When I read the helpsite in Hivemanager there recomendation is disabling this option for Mac and windows client - If I am reading it wright.

so why will you enable it ?

Another thing your link to https://support.apple.com/en-gb/HT203841  is dead. I would like to read Apples workaround.

We do have roaming problems with Mac computers, our simple solution for this is: turn your wireless off and then on again.

I don't know if it would help if we enabled the option: 802.1X pre-authentication.

We are using MS radius server 2012, it is working fine

Jan Boje
Photo of Andrew Garcia

Andrew Garcia, Official Rep

  • 368 Posts
  • 120 Reply Likes
Apple seems to have taken down that KB document. I am going to be optimistic and hope that means the problem was fixed in a recent patch.

To sum up the workaround, you need to go into your OS X keychain and automatically trust SSL for certificate used by your RADIUS server.

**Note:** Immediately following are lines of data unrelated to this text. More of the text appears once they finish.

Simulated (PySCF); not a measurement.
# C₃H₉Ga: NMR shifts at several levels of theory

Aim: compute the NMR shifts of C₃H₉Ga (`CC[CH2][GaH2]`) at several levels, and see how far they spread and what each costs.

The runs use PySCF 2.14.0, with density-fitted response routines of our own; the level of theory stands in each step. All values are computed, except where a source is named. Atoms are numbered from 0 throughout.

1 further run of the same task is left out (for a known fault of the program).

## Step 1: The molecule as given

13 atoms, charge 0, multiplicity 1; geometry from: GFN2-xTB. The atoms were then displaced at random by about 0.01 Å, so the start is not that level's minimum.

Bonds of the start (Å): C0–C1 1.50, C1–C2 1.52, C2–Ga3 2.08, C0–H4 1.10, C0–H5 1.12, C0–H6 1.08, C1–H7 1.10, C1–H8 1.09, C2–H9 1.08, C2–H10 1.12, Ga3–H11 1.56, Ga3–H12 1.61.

I found this to be a pretty effective workaround.
Photo of Jan Boje

Jan Boje

  • 47 Posts
  • 0 Reply Likes

Thanks Andrew

We hope that Apple have fix't the issues.

but what about : 802.1X pre-authentication

should we enable this feature ?

Our Radio profile is a mix from your two guidelines about high density. The one written by Andrew Von Nagy and the new one part 4 about K12 High Density Radio Profile.

It would be nice to have a guidelines for "the best way to set up roaming for Mac and PC"